The $15 million-to-$25 million project, designed to connect the light rail station to the surrounding neighborhood around North Seattle Community College by bridging I-5, suffered a serious blow in September when the feds turned down the city's request for a $15 million grant; previous Sound Transit and city funding totalling $10 million had been contingent on the federal grant.
Phillips and O'Brien wrote on Friday:
With the removal of the July 31, 2015 deadline, we can continue to stay committed and focused on supporting the regional expansion of Sound Transit’s Link light rail system and improving pedestrian and bicycle access to the light rail station for the Northgate Urban Center.
With additional time and greater focus from city and regional leaders, we are confident we can find the remaining funding necessary to construct the Northgate Pedestrian and Bicycle Bridge.
A handful of other local legislators also signed the letter: Seattle City Council member and council transportation chair Tom Rasmussen; Seattle City Council member Sally Bagshaw; state Sen. David Frock (D-46, N. Seattle); state Rep. Jessyn Farrell (D-46, N. Seattle), and state Rep. Gerry Pollet (D-46, N. Seattle).

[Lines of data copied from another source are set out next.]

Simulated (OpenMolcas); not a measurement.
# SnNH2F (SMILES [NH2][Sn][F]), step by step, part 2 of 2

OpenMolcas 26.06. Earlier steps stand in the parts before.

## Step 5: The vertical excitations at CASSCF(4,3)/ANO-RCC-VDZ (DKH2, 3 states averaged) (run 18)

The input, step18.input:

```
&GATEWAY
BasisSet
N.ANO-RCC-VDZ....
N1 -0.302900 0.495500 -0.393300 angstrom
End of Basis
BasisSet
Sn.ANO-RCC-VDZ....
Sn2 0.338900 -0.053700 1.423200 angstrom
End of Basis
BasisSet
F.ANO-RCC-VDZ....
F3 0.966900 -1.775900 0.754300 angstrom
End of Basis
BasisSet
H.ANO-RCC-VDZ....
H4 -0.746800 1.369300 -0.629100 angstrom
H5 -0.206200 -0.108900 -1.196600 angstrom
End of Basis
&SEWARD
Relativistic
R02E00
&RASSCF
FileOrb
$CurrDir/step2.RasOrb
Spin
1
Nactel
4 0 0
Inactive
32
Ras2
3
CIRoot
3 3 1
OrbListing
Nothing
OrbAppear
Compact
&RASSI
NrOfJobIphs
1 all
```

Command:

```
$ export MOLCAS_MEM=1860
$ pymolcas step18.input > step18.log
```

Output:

As Fizz reported back in 2012: Calling themselves the 92 percent, pro-bike/ped activists in Northgate rallied around the fact that only eight percent of the 15,000 daily riders predicted to use the Northgate stop would be served by the 900-stall ST parking garage that had been planned for the station.
The bridge would reduce the walk to the light rail stop from North Seattle College from 1.2 miles to .25 miles.
Northgate light rail is set to open in 2021.
Voting data says young Amazon employees are not civic minded.2. While South Lake Union and Amazon have a lot of political clout with city hall—the revitalized neighborhood has gotten an estimated $1 billion in public investment in the last decade—preliminary data from Progressive Strategies Northwest shows that the residents there, presumably many of them young Amazon employees, are not civic minded.
Midterm election turnout was certainly low, but turnout in SLU and nearby Denny Regrade, was far below the 55 percent citywide turnout at 49 and 44 percent respectively.
And keep in mind, SLU turnout is boosted by the Mirabella, the large retirement home there. For example, among the "Creative Class" demographic that SLU is bringing to our city, 22-to-35 year olds, midterm turnout was only 36 percent in SLU and only 34 percent in Denny Regrade. By way of comparison, the city's traditional enclave for younger voters, Capitol Hill, had a 47 percent turnout among 22-to-35-year olds.
The rejoinder—that 2014 was a non-presidential year—only highlights the point: Young urban voters may be more focused on national issues than local politics. And that's a potential ironic aspect of the demographic we're luring here to transform our city. (Seattle is counting on adding 120,000 people in the next 20 years)
3. Gov. Jay Inslee's $12.1 billion transportation proposal, which puts $2.2 billion toward environmentally-friendly projects, and his $1 billion carbon cap program got good marks from environmentalists last week. Sightline's Alan Durning, for example, said Gov. Inslee's "Carbon Pollution Accountability Act" (as his cap & trade plan is being called) could be “the most comprehensive and probably the most progressive carbon-pollution regulation system anywhere in the world.”
But some local environmentalists also couldn't help pointing out a discrepancy: $400 million of the carbon cash is going to fund the transportation plan, but only 18 percent of that transportation plan is going to environmentally friendly projects. That vast majority, $5.9 billion, is going to new highway capacity.
File this under "Isn't it Weird That." Inslee wants to enact a cap and trade program to reduce greenhouse gas emissions and then spend $400 million of that on a transportation plan that will increase emissions.